An Austere School Year

Frontera NorteSur

 If school officials were to pick the winning word for the next grand spelling bee, the noun austerity might be their best choice. On both sides of the US-Mexico border, the ongoing economic crisis promises lean times and more out-of-pocket expenses for many parents, students and teachers.

 In the violence-torn and economically-devastated Mexican border city of Ciudad Juarez, missing classrooms, teacher shortages and too few buses greeted thousands of students as the new school year kicked off this week.

 A Chihuahua state program that provided grants of up to approximately $150 every year for students between the third and sixth grades was cut back, with academic performance levels increased in order to reduce the number of beneficiaries.

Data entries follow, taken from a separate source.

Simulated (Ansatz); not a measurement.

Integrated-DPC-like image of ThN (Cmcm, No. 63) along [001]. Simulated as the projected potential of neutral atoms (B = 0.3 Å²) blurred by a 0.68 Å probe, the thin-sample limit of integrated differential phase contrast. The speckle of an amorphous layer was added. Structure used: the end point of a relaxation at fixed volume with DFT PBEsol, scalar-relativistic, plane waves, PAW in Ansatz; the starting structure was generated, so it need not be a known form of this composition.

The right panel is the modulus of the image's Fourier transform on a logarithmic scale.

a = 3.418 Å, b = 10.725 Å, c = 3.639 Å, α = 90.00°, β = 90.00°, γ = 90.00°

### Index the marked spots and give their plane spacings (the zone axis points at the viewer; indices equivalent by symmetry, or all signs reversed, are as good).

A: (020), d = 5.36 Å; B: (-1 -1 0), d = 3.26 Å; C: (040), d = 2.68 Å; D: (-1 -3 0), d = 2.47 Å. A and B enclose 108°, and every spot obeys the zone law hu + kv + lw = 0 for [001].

 “When the check arrives, it is motivation for the children,” said Ciudad Juarez parent Pablo Alvarez Alberto.

 School problems are greatest in the fast-growing southeastern section of the city, where  upwards of 5000 students could go without  certified teachers during the first days of the calendar year. Chihuahua state education officials blamed the teacher shortage on the late announcement of test results needed to certify educators. As a stop-gap measure, officials dispatched 76 teachers previously assigned to administrative positions to cover classrooms.

 Nationwide, three-fourths of prospective Mexican teachers flunked a certification exam this summer.

 As plans for the construction of 12 new schools are being finalized, many students are being taught in 70 portable units that have up to 30 elementary students in each classroom.  According to a report in a local newspaper, many of the portables lack air conditioning in a city where high seasonal temperatures generally persist for  weeks yet.

 But some parents reported not being able to find a school for their children at all. Ciudad Juarez parent Rosa Guerra spent Monday, August 24, fruitlessly searching for a school that would admit her five-year-old daughter Itzel.

 “It’s always the same thing,” Guerra complained. “There is no school, or there are no teachers or space.”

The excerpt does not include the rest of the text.